Newcastle residents are being offered a big discount on home composting products, with a view to reducing the amount of food waste that enters landfill.  

Newcastle Libraries Manager, Community Programs & Partnerships Alexander Mills, Newcastle Lord Mayor Nuatali Nelmes, City of Newcastle Waste Education & Program Coordinator Therese Davis and workshop presenter Dave Sivyer from Feedback Organic.

Newcastle residents can get 75 per cent off selected composting, worm farming and Bokashi fermenting products along with free home delivery, thanks to a collaboration with Compost Revolution and the City of Newcastle.

The incentive was launched in time for World Environment Day, celebrated on June 5, tying in with this year’s theme of ecosystem restoration.

To help the community understand how to compost at home successfully, the City of Newcastle has organised a series of face-to-face workshops hosted by Feedback Organic Recovery founder Dave Sivyer.

Feedback Organic Recovery is a local organisation that promotes food cycling, converting urban food waste into compost, helping produce healthy, sustainable and community-grown food.

Sivyer said the organisation wanted to drive behaviour change and make composting a societal norm for the whole community.

Feedback Organic Farm in Cardiff Heights

“Composting is incredibly important to all of us; on a national level, it costs the government about $20 billion a year just to manage food waste,” he said.

“Food waste contributes largely to landfill and greenhouse gas emissions, so if we can upskill our community and learn how to compost at home, the future benefits will be huge.

“The workshops will run through the variety of different composting options, so for people with backyards, they can use a worm farm or composting unit, and people in apartment blocks can use the smaller Bokashi system.”

Sivyer said Feedback Organic Recovery was also working on an innovation partnership with the Environmental Protection Agency (EPA) to develop a program around food waste avoidance and preventative food waste solutions.

“So, our program will be all around targeting large service organisations in Newcastle, which will filter down to the entities that operate within them, like small cafes and early childhood centres,” he said.

“We really want to encourage people to start reducing their food waste and get into good composting habits in preparation for the new organics system being developed at Summer Hill.”

The composting initiative is part of a larger recycling plan organised by the City of Newcastle, including a new commercial-grade organics recycling facility at Summer Hill Waste Management Centre.
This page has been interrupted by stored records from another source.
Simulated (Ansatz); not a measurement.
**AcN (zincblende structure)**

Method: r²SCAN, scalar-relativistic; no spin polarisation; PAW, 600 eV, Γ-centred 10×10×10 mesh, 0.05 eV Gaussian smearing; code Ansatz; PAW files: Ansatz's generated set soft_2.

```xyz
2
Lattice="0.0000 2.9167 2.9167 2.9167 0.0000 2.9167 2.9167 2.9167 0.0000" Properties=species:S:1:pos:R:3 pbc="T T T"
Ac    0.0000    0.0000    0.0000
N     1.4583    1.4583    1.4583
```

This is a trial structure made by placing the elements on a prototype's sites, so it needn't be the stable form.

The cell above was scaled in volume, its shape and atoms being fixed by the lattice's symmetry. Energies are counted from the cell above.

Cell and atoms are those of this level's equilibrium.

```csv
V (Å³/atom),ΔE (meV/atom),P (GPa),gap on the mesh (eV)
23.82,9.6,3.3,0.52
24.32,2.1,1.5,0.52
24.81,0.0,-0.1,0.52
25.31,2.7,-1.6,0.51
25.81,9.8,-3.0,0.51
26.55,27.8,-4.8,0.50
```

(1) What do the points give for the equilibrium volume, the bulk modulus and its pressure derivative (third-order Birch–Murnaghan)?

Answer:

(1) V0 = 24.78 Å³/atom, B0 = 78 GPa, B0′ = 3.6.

Once completed, this facility will allow food waste  to be collected with vegetation in the organics bins and help produce a quality compost product from kerbside organics, replacing inorganic fertiliser.  

Newcastle Libraries will also host a four-part podcast and short video series to help harness residents’ skills and knowledge of successful composting.   

Lord Mayor Nuatali Nelmes said around 30 per cent of waste in red-lid bins was food waste. Around 135 kilograms of food waste per household is thrown away each year.

“Composting and worm farming are both fantastic ways to recycle scraps from the kitchen while providing a rich fertiliser for the garden,” Cr Nelmes said.

“Households with no garden,  or limited space, can still get involved by choosing the compact Bokashi bin, which ferments a large range of food scraps including meat, citrus and dairy, so there’s a way for everyone in the community to get involved. 

“An important  impact of this program will be less food waste to landfill.”